These are some notes to myself on a baseball presentation I’m doing in a couple of weeks. Actually, I’ve been doing it pretty much constantly since last summer, just to different groups at work. I’m just trying to capture my thought process and the issues I’ve seen while developing a baseball analytical model that finds the factors most critical in a home team victory. As always, comments are welcome.
I had to relearn some basic statistics for a work assignment on Analytics – which is statistics on steroids, so I thought, what better subject than baseball? There’s tons of data available, there are statistics galore, and there are all sorts of things you can try to predict.
There are two issues that I’ve now come across while building a lab exercise based on game results – the results tend to make baseball people say, “Well, duh!” and more frighteningly, not all people understand baseball. WTF?

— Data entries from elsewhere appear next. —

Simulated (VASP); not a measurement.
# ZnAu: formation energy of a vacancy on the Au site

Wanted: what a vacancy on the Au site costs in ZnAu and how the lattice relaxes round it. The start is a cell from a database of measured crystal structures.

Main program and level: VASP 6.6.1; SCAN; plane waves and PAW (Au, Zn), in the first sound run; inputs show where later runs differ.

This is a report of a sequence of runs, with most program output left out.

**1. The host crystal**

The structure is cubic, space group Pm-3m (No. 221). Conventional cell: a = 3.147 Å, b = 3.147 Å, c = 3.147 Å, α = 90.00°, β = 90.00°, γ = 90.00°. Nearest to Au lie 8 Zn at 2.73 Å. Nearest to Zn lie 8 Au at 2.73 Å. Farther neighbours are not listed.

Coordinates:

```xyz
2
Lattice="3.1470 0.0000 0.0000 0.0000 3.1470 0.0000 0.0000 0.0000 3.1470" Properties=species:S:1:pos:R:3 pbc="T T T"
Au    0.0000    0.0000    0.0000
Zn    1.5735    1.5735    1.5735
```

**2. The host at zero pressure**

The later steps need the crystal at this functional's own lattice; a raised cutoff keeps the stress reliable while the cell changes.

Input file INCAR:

The “Well, duh!” part is actually a good thing – it means the statistical results may actually be correct, or at least believable in the baseball universe (this is called domain knowledge when you’re doing analytics.) Domain Knowledge is what allows you to know that if you’re trying to predict the home team’s score, using the home team’s RBI totals is probably cheating – since the numbers are the same.
That’s where the second problem comes in – not everyone knows what an RBI is. WTF? People know Honey Boo-Boo’s waist size and they don’t know how runs batted in are counted or what they mean?
So, now I have a presentation coming up and I expected to have to explain how the basic statistical model works, which is giving me enough heartburn. I’m using IBM SPSS Modeler (a really fun toy if it’s from work or a really sophisticated analytics platform if you’re trying to get your boss to buy it) to build a model based on MLB games from 2000-2012. (That’s a lot of games – I think there are over 24,000 records in the dataset. However, most analytics models would have more records than that.) The model looks at the factors that influence a home victory – which basically means the home team’s score is greater than the visiting team’s. (Well, duh!)
This is a major advantage of baseball – there are no ties, unless you have an idiot commissioner and the managers run out of pitchers. In the real universe, somebody is going to win. So, you can predict (try to predict) victories.
The other advantage is that baseball is a logical game of progression – you’re not going to have an interception, for example, and you can’t run out the clock. You have a specific number of batters receiving a specific number of pitches. The total number of pitches may vary, but three strikes and you’re out (this is the origin of that phrase, in case you really don’t know baseball.)
So, I will have to go over the basics of linear regression – trying to predict one value based on one or more other values, and then go over the baseball terms to explain why they are important. Oh, and explain SPSS Modeler to an audience that has never seen it.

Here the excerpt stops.